MELTZER: They’ll probably hold some and hope for the best.

ENGLAND: Some of the calculations on the rate of return for investors in the troubled assets range from 25 percent to over 40 percent, even taking into consideration that leverage will raise the price of the assets.

MELTZER: It’s because the government is putting up all the money.

ENGLAND: Do you know if anyone considered your idea of having the regulators tell banks to raise 50 percent in needed new capital and the government will guarantee a loan for the rest at favorable rates?

MELTZER: The only comment I got is from a Paulson Treasury, which is where I presented the idea, and the answer was the banks didn’t like that. It didn’t seem to me to be a very responsive answer. They may feel differently now that they’ve seen what the Congress has done [since then in proposals to limit bonuses and compensation]. But at the time they preferred to take the money from the government at concessional rates.

ENGLAND: Yes, now that we’ve seen the AIG lynch mob. . . .

MELTZER: Yes, it wasn’t as cheap as they thought it was.

ENGLAND: No. Does the fact that the mark-to-market rule has been changed before the implementation of PPIP ultimately reduce risks to the government and the taxpayer?

MELTZER: Yes. It means that if the banks actually use the new rule, and many of them will, then their losses will be smaller.

ENGLAND: I guess you saw the op-ed by Joseph Stiglitz in the New York Times yesterday [April 1] titled “Obama’s Ersatz Capitalism.”


ENGLAND: He has similar concerns to those expressed by you.

MELTZER: Yes, but he wants to make the banks fail; that is, force them into bankruptcy and have the government take them over. That’s not what I want. I want to force them to raise the capital privately. And if they can’t do that, then to declare them bankrupt or at least insolvent and then sell them off, not hold them.

ENGLAND: So, you think this can be done even with a very large institution without causing the kind of trouble we had when Lehman failed.

MELTZER: Yes. I think if you announced what you’re doing, there may be a market hit when you announce it because we would be giving up too big to fail, but we’ve got to give up too big to fail. There’s no long- term solution to these problems that doesn’t end up with less of too big to fail. We just can’t have a system, which we now have, in which the taxpayers take the losses and the bankers make the profits. Some politician is going to be smart enough to recognize that and campaign against it and it will be popular with the public. It just isn’t a good idea. That’s not the way the capitalist system is supposed to work.

ENGLAND: That’s sort of what Stiglitz was saying, but his proposal was a little bit harsher. Do you think your proposal can work and we wouldn’t have the terrible fallout we had with Lehman?

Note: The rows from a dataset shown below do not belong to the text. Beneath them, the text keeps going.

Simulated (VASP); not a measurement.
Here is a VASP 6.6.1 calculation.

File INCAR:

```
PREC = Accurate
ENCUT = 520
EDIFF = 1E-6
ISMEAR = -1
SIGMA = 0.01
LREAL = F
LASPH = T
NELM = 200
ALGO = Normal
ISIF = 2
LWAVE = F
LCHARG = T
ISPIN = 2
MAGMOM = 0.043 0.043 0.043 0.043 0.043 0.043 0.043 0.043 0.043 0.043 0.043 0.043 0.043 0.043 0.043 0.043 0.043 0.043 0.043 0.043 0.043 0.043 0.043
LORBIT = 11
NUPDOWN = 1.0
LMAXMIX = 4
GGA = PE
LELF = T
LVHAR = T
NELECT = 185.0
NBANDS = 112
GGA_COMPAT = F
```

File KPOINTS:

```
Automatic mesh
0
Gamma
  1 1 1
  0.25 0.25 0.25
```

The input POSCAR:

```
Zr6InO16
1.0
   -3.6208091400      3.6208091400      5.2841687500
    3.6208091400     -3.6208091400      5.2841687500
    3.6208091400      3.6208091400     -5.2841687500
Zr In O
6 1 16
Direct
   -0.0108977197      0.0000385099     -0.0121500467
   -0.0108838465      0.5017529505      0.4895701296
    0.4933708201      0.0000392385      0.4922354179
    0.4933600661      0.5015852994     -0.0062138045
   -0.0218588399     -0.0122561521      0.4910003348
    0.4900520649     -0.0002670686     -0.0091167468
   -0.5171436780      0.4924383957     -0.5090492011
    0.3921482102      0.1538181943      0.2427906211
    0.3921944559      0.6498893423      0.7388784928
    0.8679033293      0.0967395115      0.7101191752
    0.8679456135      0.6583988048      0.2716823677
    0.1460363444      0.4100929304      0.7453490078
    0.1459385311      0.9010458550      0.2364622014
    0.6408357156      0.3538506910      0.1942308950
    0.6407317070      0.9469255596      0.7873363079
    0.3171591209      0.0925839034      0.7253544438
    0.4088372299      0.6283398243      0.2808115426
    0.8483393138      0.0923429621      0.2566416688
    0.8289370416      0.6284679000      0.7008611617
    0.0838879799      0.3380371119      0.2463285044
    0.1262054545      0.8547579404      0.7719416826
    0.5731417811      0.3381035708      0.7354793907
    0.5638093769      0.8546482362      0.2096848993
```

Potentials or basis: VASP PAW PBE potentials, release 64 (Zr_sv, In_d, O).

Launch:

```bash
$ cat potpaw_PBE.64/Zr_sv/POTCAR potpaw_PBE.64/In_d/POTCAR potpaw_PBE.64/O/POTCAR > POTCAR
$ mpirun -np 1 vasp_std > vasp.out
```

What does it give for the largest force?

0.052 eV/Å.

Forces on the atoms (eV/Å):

MELTZER: Correct. Provided you announce and prepare people for it. The problem with Lehman was not what they did, but the fact that they suddenly changed the policy they had followed for 40 years without making any prior warning.

ENGLAND: I see. Letting Lehman fail overnight could be the dumbest move ever, I think.

MELTZER: I think it ranks as one of the dumbest moves ever.

ENGLAND: What else needs to be done to address the current economic situation, especially the weak housing sector, which is still a cloud over the economy.

MELTZER: I proposed months ago [that Congress adopt] a plan that says that if you have unsold new houses, that the government, instead of doing all the finagling in the mortgage market, . . . . should tell buyers that if you make a down payment, we will give you a tax credit for the next year or two to clean up the stock of unsold houses. And several Congressmen called me about that and introduced it as part of the stimulus package.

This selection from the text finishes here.